The Duke and Duchess of Cambridge have arrived in Ireland for their first official visit - flying commercial to Dublin airport.
William and Catherine stepped off an Aer Lingus flight on Tuesday afternoon and were given an official greeting as they arrived on the Emerald Isle.
Catherine was wearing a Catherine Walker coat and an Alessandra Rich dress.
Waiting to greet them at the bottom of the plane’s steps was a small group of dignitaries led by Britain’s Ambassador to Ireland Robin Barnett.
The Duke and Duchess have a packed schedule as they prepare to spend three days in Ireland, including an evening at an event at the Gravity Bar in the Guinness Storehouse.
They will meet a range of people from the creative arts, business, sport and charity sectors and may sample a Guinness.
The royal couple are in Ireland until Thursday.
Their three children - George, Charlotte and Louis - aren’t with them.
The Duke and Duchess of Cambridge will also go to Galway, which is the 2020 European Capital of Culture.
Ahead of the tour, the couple said they were “looking forward to building a lasting friendship with the Irish people”.
This is the first time the couple has visited Ireland on an official tour.
The couple was greeted by Art O’Leary, secretary general to the president, as they arrived for afternoon tea.
President Higgins invited the royals to sign the Distinguished Visitors’ book, before they spent time together in his study.
They were joined by Higgins’ wife Sabina, O’Leary, the Irish Ambassador to the UK Adrian O’Neill and Claire Power, the president’s adviser.
Kate and William were joined by the British Ambassador to Ireland Robin Barnett and Simon Case, the Duke of Cambridge’s private secretary.
On the menu for afternoon tea was Barry’s Tea, shamrock shortbread, oat biscuits and lemon drizzle cake made by the president’s in-house chef.

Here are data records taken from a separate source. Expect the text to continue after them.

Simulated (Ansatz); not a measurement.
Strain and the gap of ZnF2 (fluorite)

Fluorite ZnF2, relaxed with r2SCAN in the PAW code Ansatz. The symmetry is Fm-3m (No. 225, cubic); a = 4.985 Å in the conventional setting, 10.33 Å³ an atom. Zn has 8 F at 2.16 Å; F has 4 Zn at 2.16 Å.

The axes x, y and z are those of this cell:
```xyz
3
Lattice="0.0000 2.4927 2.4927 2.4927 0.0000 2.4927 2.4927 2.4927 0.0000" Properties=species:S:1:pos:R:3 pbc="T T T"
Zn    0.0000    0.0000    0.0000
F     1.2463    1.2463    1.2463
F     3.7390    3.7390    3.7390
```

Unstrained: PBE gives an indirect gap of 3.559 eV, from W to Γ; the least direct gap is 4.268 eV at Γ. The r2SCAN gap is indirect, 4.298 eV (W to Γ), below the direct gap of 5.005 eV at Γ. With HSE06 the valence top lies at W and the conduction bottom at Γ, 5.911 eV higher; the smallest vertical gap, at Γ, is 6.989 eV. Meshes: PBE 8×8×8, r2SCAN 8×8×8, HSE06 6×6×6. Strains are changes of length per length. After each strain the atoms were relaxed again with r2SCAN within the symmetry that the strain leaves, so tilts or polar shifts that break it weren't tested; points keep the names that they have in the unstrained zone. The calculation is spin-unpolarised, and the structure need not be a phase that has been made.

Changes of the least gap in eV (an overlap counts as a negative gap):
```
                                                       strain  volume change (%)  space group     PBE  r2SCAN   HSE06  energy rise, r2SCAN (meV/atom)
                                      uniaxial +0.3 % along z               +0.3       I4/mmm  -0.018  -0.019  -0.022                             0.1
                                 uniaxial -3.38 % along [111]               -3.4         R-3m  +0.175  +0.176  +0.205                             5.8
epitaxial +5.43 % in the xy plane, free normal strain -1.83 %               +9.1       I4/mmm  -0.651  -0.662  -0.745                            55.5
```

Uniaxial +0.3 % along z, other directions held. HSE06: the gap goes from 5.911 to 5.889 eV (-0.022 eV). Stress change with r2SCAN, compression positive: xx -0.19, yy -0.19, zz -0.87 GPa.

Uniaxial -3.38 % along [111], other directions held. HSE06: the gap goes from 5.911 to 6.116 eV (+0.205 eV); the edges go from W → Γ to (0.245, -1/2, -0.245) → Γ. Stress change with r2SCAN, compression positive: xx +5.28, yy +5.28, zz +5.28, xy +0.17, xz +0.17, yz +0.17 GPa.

After tea, they laid a wreath at a garden of remembrance which honours those who gave their lives for Irish independence.
They were joined by Higgins’ dog, Brod, with animal lover Kate bending down to give him a cuddle.
Kate and William also rang the Peace Bell, which was first unveiled in 2008 by then president Mary McAleese to mark the 10th anniversary of the Good Friday Agreement.
The royal couple were given a round of applause by waiting fans as they entered the Garden of Remembrance in Dublin, with some in the crowd cheering “Welcome to Ireland”.
They left a message on a wreath which read: “May we never forget the lessons of history as we continue to build a brighter future together.”
The garden was designed by Daithi Hanly, and they laid a wreath near to a large sculpture by Oisin Kelly, based on the theme of the Children of Lir.
The story is about four children who were turned into swans by their stepmother who was jealous of their father’s love.
The laid the wreath at the base of the artwork and then paused for a minute.
A spokesman for Higgins confirmed the royal couple did talk Brexit with the political leaders.
A statement said: “The couples discussed the close ties between the people of Ireland and Britain and the importance of continuing and deepening close relations between all of the peoples of these Islands.
“President Higgins, Sabina and Their Royal Highnesses spoke of the challenges ahead, including the implications of the UK’s departure from the European Union and the importance of continuing to build on the foundations of the Good Friday Agreement.”
After laying the wreath, the royal couple travelled to the government buildings in Dublin where they met Leo Varadkar and his partner Matt Barrett.
Varadkar is currently the caretaker Taoiseach, having offered his resignation to Higgins on 20 February.
Varadkar tweeted: “It was a pleasure to welcome the Duke and Duchess of Cambridge to Government Buildings this afternoon as part of their visit to Ireland.”
The duchess’s green outfit is in keeping with a royal tradition to wear the national colour on arrival in Ireland.
The Queen wore green when she made her historic trip to Ireland in 2011, donning a crepe coat and silk jade green and blue floral dress, made by Stewart Parvin.
It was a pleasure to welcome the Duke and Duchess of Cambridge to Government Buildings this afternoon as part of their visit to Ireland. pic.twitter.com/6at3JyF4ye— Leo Varadkar (@LeoVaradkar) March 3, 2020
Meghan wore a dark green dress when she and the Duke of Sussex visited in 2018, their first tour as a married couple.
And the Duchess of Cornwall wore turquoise when she carried out her first official visit in 2015.
The Prince of Wales and Camilla have made five joint visits to Ireland over the past five years, a sign of the closer Anglo-Irish relations ushered in by the Queen’s tour.